The Hunts Point Terminal Market in New York City received a $25 million federal grant this week earmarked for traffic-congestion mitigation and air quality. Elected and economic development officials at the state and federal levels hope the latest move will help keep the 45-year-old facility in the South Bronx.

The grant, awarded under the Congestion Mitigation and Air Quality Improvement Program, or CMAQ, and approved by the New York Metropolitan Transit Council, will complete the public-sector contribution to redevelopment of the market, which covers 60 acres on a South Bronx peninsula.

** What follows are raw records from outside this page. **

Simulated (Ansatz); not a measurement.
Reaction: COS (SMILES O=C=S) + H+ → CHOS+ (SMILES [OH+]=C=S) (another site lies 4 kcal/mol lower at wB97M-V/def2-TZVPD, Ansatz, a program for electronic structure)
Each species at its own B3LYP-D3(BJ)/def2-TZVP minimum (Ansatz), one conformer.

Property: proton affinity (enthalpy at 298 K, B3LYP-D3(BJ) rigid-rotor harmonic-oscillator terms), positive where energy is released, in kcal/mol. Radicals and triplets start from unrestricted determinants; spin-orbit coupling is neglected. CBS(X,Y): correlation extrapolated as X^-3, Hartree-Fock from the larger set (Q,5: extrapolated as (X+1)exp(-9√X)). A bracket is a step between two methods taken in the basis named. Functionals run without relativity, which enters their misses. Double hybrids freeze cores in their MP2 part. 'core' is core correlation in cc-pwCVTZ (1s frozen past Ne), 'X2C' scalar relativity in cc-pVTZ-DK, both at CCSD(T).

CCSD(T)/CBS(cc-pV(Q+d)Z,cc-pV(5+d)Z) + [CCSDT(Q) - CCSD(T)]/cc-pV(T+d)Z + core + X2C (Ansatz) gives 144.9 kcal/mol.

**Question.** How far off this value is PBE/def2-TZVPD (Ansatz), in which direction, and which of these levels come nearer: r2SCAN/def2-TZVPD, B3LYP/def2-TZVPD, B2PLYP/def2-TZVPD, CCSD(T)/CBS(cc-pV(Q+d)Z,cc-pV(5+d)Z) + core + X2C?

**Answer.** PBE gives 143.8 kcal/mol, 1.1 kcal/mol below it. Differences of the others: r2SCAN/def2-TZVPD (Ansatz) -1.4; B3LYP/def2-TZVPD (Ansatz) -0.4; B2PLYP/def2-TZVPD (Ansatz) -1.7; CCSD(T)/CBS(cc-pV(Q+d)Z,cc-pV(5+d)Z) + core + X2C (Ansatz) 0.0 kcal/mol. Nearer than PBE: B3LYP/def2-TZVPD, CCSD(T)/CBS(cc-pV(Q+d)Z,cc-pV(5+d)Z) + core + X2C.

Gov. Andrew Cuomo, Mayor Michael Bloomberg and several members of the state’s congressional delegation made the announcement Tuesday.

The public funding component of the public-private partnership project came in at a total of $173 million, including tax credits.

Officials pegged the overall cost at $320 million when the city launched the project in 2003.

Components include updating of infrastructure, and improvements in traffic safety and cold storage.

The Hunts Point cooperative, a group of merchants at the market, is scheduled to meet Tuesday to discuss extending a long-term lease agreement.

New York City and the cooperative agreed to a three-year extension on June 1, 2011.

“I’m not at liberty to talk to the media,” Charles Slepian, counsel to the cooperative’s board, said Wednesday.

He referred inquiries to a press officer, who did not return a message seeking comment.

“We are continuing to negotiate with the market. We feel reasonably optimistic that a deal will be reached for the long term. It’s really been a collaborative effort,” said Patrick Muncie, the vice president for public affairs at the New York City Economic Development Corp.

New Jersey officials have made no secret of their desire to snatch the market.

“We’re fighting very hard to attract them to New Jersey. That’s a big one,” Lieut. Gov. Kim Guadagno said in a radio interview last year,

Robert Steel, New York City’s deputy mayor for economic development, acknowledged New Jersey’s interest in Hunts Point while touting the project at an economic development meeting on Staten Island. “If we don’t nurture it, we will lose it,” he said.

More than 115 food wholesaling and processing firms operate out of Hunts Point, which serves an estimated 22 million people.

New York City officials say the produce market employs more than 3,600 workers, generates more than $3 billion in sales annually and serves 6,000 small-food retailers.

In addition, more than 50% of the market stocks regionally grown produce from farmers across New York State.